Posted in Broadway, Child Stars, Dance, Hollywood (History), Vaudeville etc. with tags , , , on January 5, 2013 by travsd

Photo from the American Vaudeville Museum

Today is the birthday of Eddie Tamblyn (1907-1957), father of Russ and Larry, grandfather of Amber. Never a star per se, he worked in vaudeville, Broadway and Hollywood (which is better than some) and certainly sired stars, whom it must be acknowledged are chips off the old block.

A Yonkers native, he got his start in vaudeville at 14 in a Gus Edwards act. Because of his small size, young face, and athletic dancing prowess, he would continue to play teenage boys and college-age men for the remainder of his career. The rest of the twenties were spent alternating in small roles, understudy gigs and chrous parts in Broadway shows and touring companies…and small time vaudeville and supper club gigs with his dance act, billed variously as the Vernon Revue, the Vernon Trio and the Vernon Four. As stage work dried up in the 30s he moved his growing family to Hollywood, where he got small roles, walk-ons and extra bits. Discouraged (his last part was in 1937), he took a job in an aircraft plant during the Second World War.

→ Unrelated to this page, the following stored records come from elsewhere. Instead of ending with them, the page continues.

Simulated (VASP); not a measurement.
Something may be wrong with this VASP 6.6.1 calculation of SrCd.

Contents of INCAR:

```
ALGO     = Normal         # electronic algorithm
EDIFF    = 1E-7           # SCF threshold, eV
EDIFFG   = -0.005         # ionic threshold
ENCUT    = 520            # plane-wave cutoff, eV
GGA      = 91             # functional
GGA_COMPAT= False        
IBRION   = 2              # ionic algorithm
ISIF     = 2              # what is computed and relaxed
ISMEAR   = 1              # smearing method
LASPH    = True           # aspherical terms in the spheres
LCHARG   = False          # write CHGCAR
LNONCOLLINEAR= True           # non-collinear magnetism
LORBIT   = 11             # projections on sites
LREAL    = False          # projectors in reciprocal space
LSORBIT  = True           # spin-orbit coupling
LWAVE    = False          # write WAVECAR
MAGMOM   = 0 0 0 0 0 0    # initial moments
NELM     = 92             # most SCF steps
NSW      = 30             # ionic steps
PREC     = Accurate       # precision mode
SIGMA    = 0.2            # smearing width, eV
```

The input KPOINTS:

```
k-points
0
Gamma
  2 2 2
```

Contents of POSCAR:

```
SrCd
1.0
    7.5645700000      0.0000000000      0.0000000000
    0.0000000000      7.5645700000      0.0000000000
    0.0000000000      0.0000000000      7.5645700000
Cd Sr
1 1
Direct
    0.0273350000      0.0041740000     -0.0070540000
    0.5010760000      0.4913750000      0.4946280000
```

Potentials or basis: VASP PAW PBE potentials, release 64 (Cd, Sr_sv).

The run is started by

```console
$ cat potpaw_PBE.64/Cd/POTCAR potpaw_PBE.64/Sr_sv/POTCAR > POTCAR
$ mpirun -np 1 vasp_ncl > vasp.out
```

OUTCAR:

Luckily, by his teen years, Eddie’s son Russ was appearing in films, where he would soon be renowned for his atheletic, acrobatic dancing abilities as well as his acting (he was nominated for a Best Supporting Actor Oscar for Peyton Place). Fortunately, Eddie lived long enough to see Russ reach the top; sadly he wasn’t around for his many later successes. Eddie’s son Larry, who is about ten years younger than Russ, is a composer, most famous for being the keyboard player of the seminal garage band The Standells.

To find out more about the variety arts past and present, consult No Applause, Just Throw Money: The Book That Made Vaudeville Famous, available at Amazon, Barnes and Noble, and wherever nutty books are sold. And don’t miss Chain of Fools: Silent Comedy and Its Legacies from Nickelodeons to Youtube, to be released by Bear Manor Media in 2013.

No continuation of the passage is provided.